For the rest of the decade, La Follette traveled around the state speaking out against crooked politicians, powerful lumber barons, and corrupt railroad interests. Elected governor in 1900, he pledged to institute reforms to protect common people. Those who followed him called themselves "Progressive" Republicans. They believed that the proper business of government was not business, but service to the common people.

The 'Wisconsin Idea'

Elected to state, local and national offices, Progressives crafted a broad spectrum of reforms. They worked with faculty from the University of Wisconsin to help draft laws, provide expert advice, and serve on commissions. The "Wisconsin Idea," as this relationship was called, held that an effective and accountable government worked best with the help of academic experts. It was sometimes expressed as, "the boundaries of the campus are the boundaries of the state."

Scholars John R. Commons (1862-1945) and Edwin Witte (1887-1960) worked closely with Progressive politicians to create programs that benefited workers, consumers, and the disadvantaged. A new Legislative Reference Library led by Charles McCarthy (1873-1921) quickly provided lawmakers with expert information from trained researchers. The library included a bill-drafting office that was adopted in governments around the world.

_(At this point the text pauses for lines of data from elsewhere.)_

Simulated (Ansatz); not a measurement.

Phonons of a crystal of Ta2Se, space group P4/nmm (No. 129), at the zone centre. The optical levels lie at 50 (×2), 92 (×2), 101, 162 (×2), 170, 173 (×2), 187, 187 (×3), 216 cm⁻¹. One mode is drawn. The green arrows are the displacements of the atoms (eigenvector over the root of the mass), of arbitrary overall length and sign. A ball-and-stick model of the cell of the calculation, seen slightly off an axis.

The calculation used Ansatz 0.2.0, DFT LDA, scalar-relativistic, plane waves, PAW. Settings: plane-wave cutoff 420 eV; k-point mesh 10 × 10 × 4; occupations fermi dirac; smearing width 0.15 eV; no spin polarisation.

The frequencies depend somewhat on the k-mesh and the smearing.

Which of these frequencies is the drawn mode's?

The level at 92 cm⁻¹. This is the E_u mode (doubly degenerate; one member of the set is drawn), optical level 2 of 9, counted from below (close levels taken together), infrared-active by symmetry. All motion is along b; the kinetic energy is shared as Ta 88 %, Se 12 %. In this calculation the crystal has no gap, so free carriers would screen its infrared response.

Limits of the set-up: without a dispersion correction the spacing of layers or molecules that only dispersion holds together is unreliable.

Progressive Movement Reforms

Under Governor La Follette’s leadership from 1900-1905, the legislature established direct primary elections that gave voters, rather than political party leaders, the right to choose primary candidates. It also doubled taxes on railroads, broke up business monopolies, preserved state forests, and defended small farmers.

Under Governor James Davidson (1854-1922), who held office 1906-1911, new laws provided state control over how corporations issued stock and imposed stricter regulations on railroad and insurance companies.

The most important Progressive legislation passed during the 1911 session under Governor Francis McGovern (1866-1946). This legislature instituted one of the nation's first workers’ compensation programs, passed laws to regulate factory safety, encouraged the formation of cooperatives, established a state income tax, and limited work hours for women and children. Progressive officials also founded Wisconsin’s state parks system and investigated conditions on Wisconsin Indian reservations.

A number of the Progressive's reforms were adopted nationally.

Milwaukee Socialism Follows Different Model

In Milwaukee, reform followed a different model. Often called "sewer socialism" for its back-to-basics approach, Milwaukee Socialists wanted to clean up neighborhoods and factories and improve education. Milwaukee Socialists rejected the Progressives' idea that government should regulate business. Instead, they wanted to replace the existing capitalist system that allowed each business to function independently with government-owned industries that would protect workers and consumers.

EnlargeStudio portrait of Meta Berger seated.

Meta Berger

Wife of Socialist Victor Berger, Meta chose a life of public service and political activism over the conventionality and respectability common to women of her generation. View the original source document: WHI 52054

This viewpoint gained widespread popularity through the work of Austrian immigrant and newspaperman Victor Berger (1860-1929). Berger developed a program of political action that, while operating under the name Socialism, was more a variety of moderate reform. He was first elected congressional representative in 1910 and, though indicted for anti-war activities during World War I, was re-elected in 1918.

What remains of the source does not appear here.